The economies of Eastern Europe have grown in recent decades largely on the backs of heavy industry, mechanisation, and agriculture. In many countries, this has led to significant greenhouse gas emissions, a reliance on inefficient technologies, and a policy environment that did not support green growth. As part of their commitments to global climate change agreements, signatory countries pledged to reduce emissions. After committing to cleaner ways, however, these countries faced a common challenge: where to start?
Each of the six countries of the European Union’s Eastern Partnership now has a plan. Under Clima East, a 4½-year programme funded by the European Commission and implemented by DAI, the countries—Armenia, Azerbaijan, Belarus, Georgia, Moldova, and Ukraine—assessed how to best reduce emissions and adapt their industries, agriculture, and households to climate change.
As luck would have it, this planning was well timed. Clima East originally launched in 2012 to continue support of the Kyoto climate agreements from 15 years earlier. But the Clima East team pivoted when the United Nations Framework Convention on Climate Change (UNFCCC) announced that participants of the 2016 Paris Conference would need to draft and submit, in advance, their Intended Nationally Determined Contributions (INDCs). The team was well placed to support the development of these INDCs and ensure they were technically sound and suitably ambitious.
As a result, the Eastern Partnership nations are prepared to address and, over time, meet their Paris commitments to consume less energy, reduce emissions, and increase use of energy from renewable sources. They are also prepared to put strategies in place to support adaptation to a changing climate across a range of core economic sectors.
Clima East’s holistic approach to supporting these partner nations produced an array of results for each country. Some examples:
- In Armenia, the country’s Environmental Project Implementation Unit was accredited to access and implement funding from a major source—the global Adaptation Fund.
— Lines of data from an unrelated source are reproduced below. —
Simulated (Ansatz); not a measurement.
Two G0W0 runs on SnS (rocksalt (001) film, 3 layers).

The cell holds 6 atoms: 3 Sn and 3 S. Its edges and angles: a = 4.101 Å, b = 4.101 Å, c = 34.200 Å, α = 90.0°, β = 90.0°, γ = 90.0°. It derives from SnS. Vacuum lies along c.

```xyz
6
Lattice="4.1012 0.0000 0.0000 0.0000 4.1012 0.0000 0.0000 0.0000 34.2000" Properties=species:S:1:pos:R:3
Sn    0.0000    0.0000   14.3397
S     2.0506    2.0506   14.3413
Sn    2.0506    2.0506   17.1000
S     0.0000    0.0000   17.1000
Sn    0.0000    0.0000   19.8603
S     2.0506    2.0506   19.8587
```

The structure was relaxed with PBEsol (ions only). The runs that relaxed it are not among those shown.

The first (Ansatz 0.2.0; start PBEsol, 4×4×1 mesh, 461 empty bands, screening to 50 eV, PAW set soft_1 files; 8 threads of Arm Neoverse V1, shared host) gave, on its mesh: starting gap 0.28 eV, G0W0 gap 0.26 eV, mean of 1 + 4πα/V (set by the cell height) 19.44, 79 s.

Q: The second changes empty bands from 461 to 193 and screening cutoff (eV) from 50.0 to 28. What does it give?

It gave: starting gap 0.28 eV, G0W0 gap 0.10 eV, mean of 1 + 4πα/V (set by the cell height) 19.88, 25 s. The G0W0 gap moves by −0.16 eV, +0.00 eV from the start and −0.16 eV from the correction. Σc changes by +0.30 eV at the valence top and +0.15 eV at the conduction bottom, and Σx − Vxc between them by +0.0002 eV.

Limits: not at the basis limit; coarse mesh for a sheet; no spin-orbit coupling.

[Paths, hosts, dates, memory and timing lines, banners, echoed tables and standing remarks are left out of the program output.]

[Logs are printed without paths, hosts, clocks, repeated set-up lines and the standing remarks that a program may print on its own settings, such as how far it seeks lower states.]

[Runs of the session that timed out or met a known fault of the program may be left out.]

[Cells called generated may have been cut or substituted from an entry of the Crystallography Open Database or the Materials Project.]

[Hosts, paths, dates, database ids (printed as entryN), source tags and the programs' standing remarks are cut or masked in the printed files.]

- In Azerbaijan, gaps in the country’s land use, land-use change, and forestry inventory were identified and recommendations made on steps to improve local stakeholders’ capacities in this key area of greenhouse gas reporting.
- In Belarus, more than 200 people across 20 ministries, agencies, and other organisations were engaged and informed about international climate adaptation and mitigation best practices, including for planning agriculture adaptation and for obligations and opportunities under the Paris Agreement.
- In Georgia, roadmaps were produced to align with EU legislation in fluorinated gases, such as hydrofluorocarbons, and other ozone-depleting substances.
- In Moldova, civil society organisations were engaged in the crucial policy processes under way.
- In Ukraine, backlogged requests for improvements made by UNFCCC reviewers were addressed.
A brochure describing Clima East’s broader results is available here:
Supporting Preparations to Honor Commitments
Europe and its eastern neighbors are increasingly affected by rising global temperatures related to climate change. The World Bank, for example, forecasts fluctuations in crop growing conditions by 2050 that will be especially difficult for small, poorer farms in the region to address. More frequent, more severe floods, droughts, and heatwaves are expected to affect industry, agriculture, and, ultimately, public health.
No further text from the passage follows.